Search for the intricate connection of memory. If a memory slips in unbidden during the day, track its source. What where you doing or thinking when the memory came to light? In writing from memory, be selective. If you’re crafting nonfiction, remember that essays and memoirs don’t wander, they are defined by theme and meaning. It’s impossible to write about every event from birth to death. Choose significant moments, narrow your time frame.
      Memory is a slippery thing. A distant scene will appear unbidden; a tragedy will refuse to leave our consciousness. We are sometimes haunted by our past and sometimes able to step into a distant time to relish life again. When mining the past, ask yourself what it means. So often we understand ourselves, our families, our tragedies long after events unfolds So often we spend our lives puzzling, teasing over the meaning of things. Marilyn Ferguson suggests, "In most lives insight has been accidental. We wait for it as primitive man awaited lightening for a fire. But making mental connections is our most crucial learning tool, the essence of human intelligence; to forge links; to go beyond the given; to see patterns, relationship, context."

Sunday, May 29, 2011

Market Resource
Here is a resource for those of you looking to publish that I've just run across: Duotropes Digest   It's a free listing of poetry and fiction publications. If you have success with this resource, please let me know.
"Criticism may not be agreeable, but it is necessary. It fulfills the same function as pain in the human body. It calls attention to an unhealthy state of things.”  ~Winston Churchill
What about you?
I've been blogging here on and off since 2004. Seems like a long time, but I discontinued blogging when I was literally writing three books at the same time and slowed down a lot while recovering from an accident. As we all know there is a lot of noise and information on the internet, so I'm wondering, what kind of content are you looking for here? I plan to continue interviewing authors and passing along tidbits about the writing life. My columns and longer pieces will be featured at my web site from now on. But I'd like to fill a need here before my next books are published. Your input would be appreciated. Meanwhile, keep writing, keep dreaming, have heart
Quick Take:
Fiction should always portray higher truths and the human heart exposed.

Wednesday, May 25, 2011

Skies silver and drippy over Portland. I'm distracted today. My daughter is going to be induced and will be having her daughter by tomorrow. So if I'm not around, I'm busy with my family.  Also, there is still plenty of time to register for Summer in Words June 24-26 in Cannon Beach, Oregon although spaces are filling up. Meanwhile, people out there keep writing. And if you have a first draft that is not working break through your resistence--and trust me, you have it in some form, and come at it with new eyes and lots of stamina.

Monday, May 23, 2011

The Writing Life turns 100!
The newsletter that is. Here's  the proof .
Although I couldn't format it worth a damn, this still is issue 100. Which means  I'm still writing folks. How about you? 
Programming Note:
I'm going to be the guest on Barbara DeMarco Barrett Writers on Writing show this Wednesday at 9 AM (May 25) Pacfic Time. Writers on Writing is a weekly radio program produced and hosted by author Barbara DeMarco-Barrett, with co-host Marrie Stone. Each Wednesday at 9am Pacific, writers, poets and literary agents join her and/or Marrie. The show is broadcast from the studios of KUCI-FM; on your radio in Orange County, CA, at 88.9 and simulcast worldwide at http://www.kuci.org/.
I'll be yakking for an hour, so please listen in or you can download the podcast here

Sunday, May 22, 2011

From an Editor's Desk
Often when I lecture I talk about how all the new media is changing the way in which readers perceive communications. Plugged into televisions, smart phones, YouTube,  and text messages, we don't  see the world in the same way any more. And we while we read in the same linear, left to right fashion that we once did when opening a book, our brain is acclimated to all sorts of stimulus. Because our brain is receiving messages and stories in images and sounds all the time, electronic media is returning us to an auditory and visual culture. As in the days before books and reading. 

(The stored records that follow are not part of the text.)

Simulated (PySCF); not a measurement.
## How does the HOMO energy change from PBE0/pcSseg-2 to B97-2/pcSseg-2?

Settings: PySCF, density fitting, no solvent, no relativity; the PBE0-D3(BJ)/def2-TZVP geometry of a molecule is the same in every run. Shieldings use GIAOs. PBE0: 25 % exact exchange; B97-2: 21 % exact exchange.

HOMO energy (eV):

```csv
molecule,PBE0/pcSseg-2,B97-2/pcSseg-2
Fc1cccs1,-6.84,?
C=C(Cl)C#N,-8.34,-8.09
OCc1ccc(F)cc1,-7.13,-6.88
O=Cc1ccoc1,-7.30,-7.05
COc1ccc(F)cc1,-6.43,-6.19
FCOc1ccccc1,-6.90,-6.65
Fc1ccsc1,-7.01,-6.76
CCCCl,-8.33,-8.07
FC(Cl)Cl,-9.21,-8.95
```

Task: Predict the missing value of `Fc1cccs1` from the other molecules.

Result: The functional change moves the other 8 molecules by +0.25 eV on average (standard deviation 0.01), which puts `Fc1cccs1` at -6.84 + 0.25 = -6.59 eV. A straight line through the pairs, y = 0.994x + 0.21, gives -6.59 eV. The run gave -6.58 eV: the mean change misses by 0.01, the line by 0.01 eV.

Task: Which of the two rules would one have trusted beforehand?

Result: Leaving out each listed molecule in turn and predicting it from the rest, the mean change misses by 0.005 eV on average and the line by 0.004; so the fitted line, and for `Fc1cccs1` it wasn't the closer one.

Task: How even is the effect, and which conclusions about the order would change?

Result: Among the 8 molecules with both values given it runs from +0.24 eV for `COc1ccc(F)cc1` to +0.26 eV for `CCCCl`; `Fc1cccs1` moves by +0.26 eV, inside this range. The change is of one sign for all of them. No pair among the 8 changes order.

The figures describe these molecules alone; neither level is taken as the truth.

So think about it when you're writing. Humans have been listening to stories for 190,000 years. Over this span of time, we’ve developed deeply unconscious ways of responding to Story. However, these days, the audio and visual stimuli that exists all around us makes the reader/listener/viewer feel emotions with a lot of immediacy from sound. Your words on the page need that same degree of resonance, potency, and drama as stories they watch and hear. Just saying.

Friday, May 20, 2011

Programming Note:
Cannon Beach shoreline
I've just added updates and reminders about Summer in Words over at the website. If you've been vacillating about joining us, remember that May 24th is the final date to receive the discount on the hotel room at the Hallmark Inn & Resort.
Think about Not Waiting Your Turn
Blue, blue skies as another perfect spring day is unfolding here. If you've been following this blog you might know that I grew up in small town in northern Wisconsin where a bunch of my aunts, uncles, and cousins still live and where my maternal grandparents are buried. That I was a girl who spent much of her childhood outdoors, swimming, bicycling, ice skating under wide skies and exploring forests after adventure. And when I was 14 my family  moved to another small town in southern Wisconsin about 20 miles from Milwaukee and five miles from the wide, cold waters of Lake Michigan. In Wisconsin they talk a lot about "lake effect" weather because Lake Michigan is the eastern border, Lake Superior the northern border and there are thousands of lakes dotted throughout the state. It's a place of waters, simple as that.

When I moved to the second small town I attended a high school that offered dozens of electives and I started studying journalism and fell in love with it. I'd always loved to write and was writing fantasies and poems and such that kids write, but in journalism I found a sort of home, because I loved news and I realize now that I loved to explain things, or at least try to explain things. That sorting out ideas on the page made me feel something I didn't feel in any other part of my life. Which back when I was a teenager wasn't all that happy because I was a teen and there were lots of reasons not to be happy.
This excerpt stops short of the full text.